Posted by kucai on 30 December 2015 in English.

Just finished aligning the northern half of Jabor-Jerangau highway (about 50km) to newly available Bing imagery. Since the highway was originally created based on a gps track (I think), there was quite an offset between the gps track and Bing.

Also in some areas, it seemed that hiways on Mapbox imagery lay much closer to accumulated gps track than Bing, but that can possibly be attributed to the difference between coarse level 17 zoom to Bings level 18/19 color imagery. Bing is about 20-30 meters away from gps tracks.

I think I’ll wait for more gps tracks before I offset the imagery. For now, I’ll focus on making pretty highways…

Thank you Bing.. need moarrr…

Location: 4,902, 103,212

Discussion

Comment from flohoff on 30 December 2015 at 09:50

An offset between Sat/Aerial Imagery and GPS Tracks is in 99% caused by broken imagery georeferencing. So you better stay with GPS tracks and fix the imagery offset.

Comment from Hjart on 30 December 2015 at 10:40

Do not take for granted that Bing imagery is correctly aligned. gps-traces may be not be accurate either, but since I see several that seem fairly good quality along that highway, I would trust them over Bing.

Comment from Rovastar on 30 December 2015 at 12:07

Often Bing is much better than some dodgy GPS track. Carry on aligning. So people here do not modern technology to contribute to openstreetmap.

Comment from BushmanK on 30 December 2015 at 17:46

Gentlemen, it’s better to leave aside all assumptions and personal beliefs. Take a look at this example (open it in new window): gps tracks Two single tracks, currently perfectly aligned with road, are from precision GPS measurement (raw data processed with RTKLib). Image was shifted several meters away from the true position before it was aligned to these two tracks. The whole bunch of red and green lines near the intersection are tracks, collected by different people using their dash receivers, handheld navigators and smartphones. All of them are systematically shifted away from the road because of Kalman algorithm filtering, implemented in every conventional GPS receiver to eliminate sudden jumps of track.

Conclusion: both Bing imagery and GPS tracks can have systematic (constant) shift. Only those GPS tracks, collected by precision equipment, or at least - using handheld receiver with good antenna (not a smartphone), collected by walking (not driving) are more or less good reference data. Single track with unknown origin presumably has the same or even worse quality compared to Bing imagery.

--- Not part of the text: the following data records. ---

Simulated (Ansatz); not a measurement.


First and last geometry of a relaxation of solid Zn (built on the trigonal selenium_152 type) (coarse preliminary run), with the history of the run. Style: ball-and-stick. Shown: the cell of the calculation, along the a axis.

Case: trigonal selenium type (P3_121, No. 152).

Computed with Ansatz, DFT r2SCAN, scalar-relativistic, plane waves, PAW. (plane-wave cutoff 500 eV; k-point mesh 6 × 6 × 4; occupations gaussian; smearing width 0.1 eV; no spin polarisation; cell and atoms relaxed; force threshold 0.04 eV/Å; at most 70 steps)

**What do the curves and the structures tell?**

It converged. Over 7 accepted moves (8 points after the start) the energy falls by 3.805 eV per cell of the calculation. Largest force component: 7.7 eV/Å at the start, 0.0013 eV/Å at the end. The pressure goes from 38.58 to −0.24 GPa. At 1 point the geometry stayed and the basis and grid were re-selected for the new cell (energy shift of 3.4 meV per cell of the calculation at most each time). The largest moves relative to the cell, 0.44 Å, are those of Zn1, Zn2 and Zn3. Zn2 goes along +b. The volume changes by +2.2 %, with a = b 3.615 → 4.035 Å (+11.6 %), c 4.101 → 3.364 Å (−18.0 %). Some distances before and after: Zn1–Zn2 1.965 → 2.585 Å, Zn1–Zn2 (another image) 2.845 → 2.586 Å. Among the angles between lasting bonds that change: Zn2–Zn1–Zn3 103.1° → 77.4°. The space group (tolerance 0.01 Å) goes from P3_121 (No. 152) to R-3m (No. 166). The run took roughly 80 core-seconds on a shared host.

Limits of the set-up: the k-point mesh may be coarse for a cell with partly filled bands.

Comment from Hjart on 31 December 2015 at 10:07

I just had a look at the area again with the Strava cycling heatmap layer active (in JOSM) and see a lot of both major and minor roads covered. You may want to have a look at it, since these are generally quite reliable.

Also in my experience gps-traces collected while cycling are much better than those collected while driving cars or walking (since when walking you will often not keep your phone or gps-receiver steady).

Comment from BushmanK on 31 December 2015 at 18:29

@Hjart, Much better compared with what? Comparison of several tracks having unknown precision is useless from the point of metrology. Indeed, some obviously bad features like sudden jumps in one track and lack of them in another can make people thinking that smoother track is better, but technically, smoothness means nothing, as you can clearly see on illustration above - all tracks with significant constant shift look smooth.

But thank you anyway for mentioning Strava tracks.

Comment from Warin61 on 1 January 2016 at 07:21

From a metrology point of view;

Consumer GPS devices typically have uncertainties (with a 1 sigma level of confidence) of 10 meters.

Smart phones typically have more due to the antenna problem.

An averaging of many GPS tracks taken at significantly different times would decrease the uncertainty. Source of the reduced uncertainties are ‘noise’ from the positional uncertainty of the satellites, propagation time noise. I have multiple tracks (>30) of a bicycle ride I regularly do .. that is interesting to compare them to the satellite view. I think Tracks 4 Africa and Australia use the sampled points and combine those less than 2 sigma from the mean track derived from of all the points, and then use the remaining ones to obtain an average track. This removes the statistical outliers to give the result with the least uncertainty.

I have observed a one time offset in my personal consumer GPS of about 10 meters. That was resolved by a reboot of the device. In general the reported ‘error’ is 10 meters, but the observed accuracy is much better, possibly because my observations take place when stopped.


Satellite imagery suffers from many sources of ‘error’. One of these is parallax. Combine that with height variation over the image and the errors can be large. Having said that .. the satellite image is good at presenting a view of what is there, possibly distorted and offset. But it gives a reasonable idea. Where there are no GPS tracks it is a lot better than nothing. A simple offset correction on one image tile .. may work if the terrain is flat and level, any bumps, slops and you will probably needs multiple corrections across the tile.

Comment from BushmanK on 1 January 2016 at 19:16

@Warin61,

Only static measurements, taken in open field with open sky, have true natural distribution of position around the true point. Factors such as movement with constant speed, permanent obstacles (buildings, walls) will always lead to constant error in addition to stochastic distribution.

Talking about real accuracy and precision of own tracks makes sense only in case if you have precision reference data (fine scale map, for example) to compare. Otherwise, you can only talk about estimated error (derived from DOP, which is also an estimated value).